Troubleshooting performance#

There are a number of optimizations that you can do to your corpus to speed up MFA or make it more accurate.

Speed optimizations#

Convert to basic wav files#

In general, 16kHz, 16-bit wav files are lingua franca of audio, though they are uncompressed and can take up a lot of space. However, if space is less an issue than processing time, converting all your files to wav format before running MFA will result in faster processing times (both load and feature generation).

Script example#

Warning

This script modifies audio files in place and deletes the original file. Please back up your data before running it if you only have one copy.

import os
import subprocess
import sys

corpus_directory = '/path/to/corpus'

file_extensions = ['.flac', '.mp3', '.wav', '.aiff']

def wavify_sound_files():
    for speaker in os.listdir(corpus_directory):
        speaker_dir = os.path.join(corpus_directory, speaker)
        if not os.path.isdir(speaker_dir):
            continue
        for file in os.listdir(speaker_dir):
            for ext in file_extensions:
               if file.endswith(ext):
                   path = os.path.join(speaker_dir, file)
                   if ext == '.wav':
                      resampled_file = path.replace(ext, f'_fixed{ext}')
                   else:
                      resampled_file = path.replace(ext, f'.wav')
                   if sys.platform == 'win32' or ext in {'.opus', '.ogg'}:
                       command = ['ffmpeg', '-nostdin', '-hide_banner', '-loglevel', 'error', '-nostats', '-i', path '-acodec' 'pcm_s16le' '-f' 'wav', '-ar', '16000', resampled_file]
                   else:
                       command = ['sox', path, '-t', 'wav' '-r', '16000', '-b', '16', resampled_file]
                   subprocess.check_call(command)
                   os.remove(path)
                   os.rename(resampled_file, path)

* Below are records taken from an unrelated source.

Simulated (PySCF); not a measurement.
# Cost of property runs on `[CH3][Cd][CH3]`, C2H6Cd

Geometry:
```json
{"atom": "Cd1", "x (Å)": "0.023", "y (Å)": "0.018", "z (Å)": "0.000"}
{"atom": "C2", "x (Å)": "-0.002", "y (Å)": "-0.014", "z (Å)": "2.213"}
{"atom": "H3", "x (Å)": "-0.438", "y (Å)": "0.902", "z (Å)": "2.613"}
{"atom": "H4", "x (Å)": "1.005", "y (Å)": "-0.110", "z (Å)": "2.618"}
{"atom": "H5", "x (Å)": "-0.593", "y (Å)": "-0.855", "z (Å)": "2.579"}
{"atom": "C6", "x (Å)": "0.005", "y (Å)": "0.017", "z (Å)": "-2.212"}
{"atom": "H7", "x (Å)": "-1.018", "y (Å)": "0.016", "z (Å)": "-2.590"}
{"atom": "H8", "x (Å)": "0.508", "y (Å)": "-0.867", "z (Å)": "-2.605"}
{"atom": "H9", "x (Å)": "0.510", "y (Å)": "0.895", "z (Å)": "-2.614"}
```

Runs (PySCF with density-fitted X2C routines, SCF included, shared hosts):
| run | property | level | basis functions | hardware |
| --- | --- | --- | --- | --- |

if __name__ == '__main__':
    wavify_sound_files()

Note

This script assumes that the corpus is already adheres to MFA’s supported Corpus formats and structure (with speaker directories of their files under the corpus root), and that you are in the conda environment for MFA.

Downsample to 16kHz#

Both Kaldi and SpeechBrain operate on 16kHz as the primary sampling rate. If your files have a sampling rate greater than 16kHz, then every time they are processed (either as part of MFCC generation in Kaldi, or in running SpeechBrain’s VAD/Speaker classification models), there will be extra computation as they are downsampled to 16kHz.

Note

As always, I recommend having an immutable copy of the original corpus that is backed up and archived separate from the copy that is being processed.

Script example#

Warning

This script modifies the sample rate in place and deletes the original file. Please back up your data before running it if you only have one copy.

import os
import subprocess

corpus_directory = '/path/to/corpus'

file_extensions = ['.wav', '.flac']

def fix_sample_rate():

    for speaker in os.listdir(corpus_directory):
        speaker_dir = os.path.join(corpus_directory, speaker)
        if not os.path.isdir(speaker_dir):
            continue
        for file in os.listdir(speaker_dir):
            for ext in file_extensions:
               if file.endswith(ext):
                   path = os.path.join(speaker_dir, file)
                   resampled_file = path.replace(ext, f'_resampled{ext}')
                   subprocess.check_call(['sox', path, '-r', '16000', resampled_file])
                   os.remove(path)
                   os.rename(resampled_file, path)

if __name__ == '__main__':
    fix_sample_rate()

Note

This script assumes that the corpus is already adheres to MFA’s supported Corpus formats and structure (with speaker directories of their files under the corpus root), and that you are in the conda environment for MFA.

Change bit depth of wav files to 16bit#

Kaldi does not support .wav files that are not 16 bit, so any files that are 24 or 32 bit will be processed by sox. Changing the bit depth of processed wav files ahead of time will save this computation when MFA processes the corpus.

Script example#

Warning

This script modifies the bit depth in place and deletes the original file. Please back up your data before running it if you only have one copy.

import os
import subprocess

corpus_directory = '/path/to/corpus'


def fix_bit_depth():

    for speaker in os.listdir(corpus_directory):
        speaker_dir = os.path.join(corpus_directory, speaker)
        if not os.path.isdir(speaker_dir):
            continue
        for file in os.listdir(speaker_dir):
            if file.endswith('.wav'):
                path = os.path.join(speaker_dir, file)
                resampled_file = path.replace(ext, f'_resampled{ext}')
                subprocess.check_call(['sox', path, '-b', '16', resampled_file])
                os.remove(path)
                os.rename(resampled_file, path)

if __name__ == '__main__':
    fix_bit_depth()

Note

This script assumes that the corpus is already adheres to MFA’s supported Corpus formats and structure, and that you are in the conda environment for MFA.